User:Fajne Farita

From mediawiki.org

A free-lance researcher and journalist. Interested in learning how language shapes thought and gives away lie.


Fajne's modest attempts to improve Wikipedia as a part of ORES team include:

  1. An investigation into mislabeled revisions in the ORES training set (Damaging/Badfaith). Turned out, of 100 edits 48 were mislabeled. Why?
  2. Active learning for ORES. Useful or nah?
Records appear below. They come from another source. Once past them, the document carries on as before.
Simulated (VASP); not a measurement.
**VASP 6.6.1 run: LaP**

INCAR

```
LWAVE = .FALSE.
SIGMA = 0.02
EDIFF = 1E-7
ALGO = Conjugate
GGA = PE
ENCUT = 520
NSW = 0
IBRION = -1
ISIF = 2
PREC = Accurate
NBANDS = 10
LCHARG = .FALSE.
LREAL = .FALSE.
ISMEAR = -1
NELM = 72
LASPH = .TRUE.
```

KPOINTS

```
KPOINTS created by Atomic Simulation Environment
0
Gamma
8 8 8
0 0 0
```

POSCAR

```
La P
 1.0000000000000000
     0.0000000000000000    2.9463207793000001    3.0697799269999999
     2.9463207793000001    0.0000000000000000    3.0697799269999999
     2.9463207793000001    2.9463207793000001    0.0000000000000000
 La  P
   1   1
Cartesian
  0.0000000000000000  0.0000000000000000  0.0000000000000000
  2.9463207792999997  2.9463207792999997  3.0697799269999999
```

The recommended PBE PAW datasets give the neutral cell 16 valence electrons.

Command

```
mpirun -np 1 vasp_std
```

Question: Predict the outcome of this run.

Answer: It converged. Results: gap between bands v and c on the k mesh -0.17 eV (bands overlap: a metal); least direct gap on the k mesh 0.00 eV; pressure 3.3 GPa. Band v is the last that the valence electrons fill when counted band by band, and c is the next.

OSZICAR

Separately, Fajne worked with Wikipedia data while studying in the Information School, Berkeley. Something from that dark period:

  1. An attempt to build a pipeline of ML classifiers that would predict whether a Wikipedia article will be edited in the next 24 hours. Gigabytes of data, tons of features, feature importance analysis and 76% acc. on a balanced set and even worse in the real life. Here you go, Looking For a Needle in the Haystack.
  2. Can you tell a vandal edit from a regular one by how its grammar feels? Probabilistic context-free grammar features (PCFG) were supposed to help. As Fajne's work shows, grammar features rank from 12th to 72th in the feature importance rating in both Damaging and Goodfaith models, which means they can play an important role in the classification process but need more training data to become truly useful.
  3. In 2006, Wikipedia editors’ community underwent an accidental social experiment: the Wikimedia Foundation introduced their first anti-vandal automated tools. This experiment had different outcomes for the English and the Russian language communities. It is well known that after the new algorithm started catching newly joined editors on vandalism, often mistakenly, the English Wikipedia saw a sizable decline in their editor’s population. It is not widely known that the Russian Wikipedia was the only one among the Wikis that did not experience that problem. Do Russian pro bono editors differ from the English speaking ones? Is their motivation stronger? Does the Russian wiki-community provide a better support for the newbies? Is the new editors’ high survival rate caused by the social organizational structure of the Russian Wikipedia? Try to find the answers in What Does It Take to Be Pro Bono?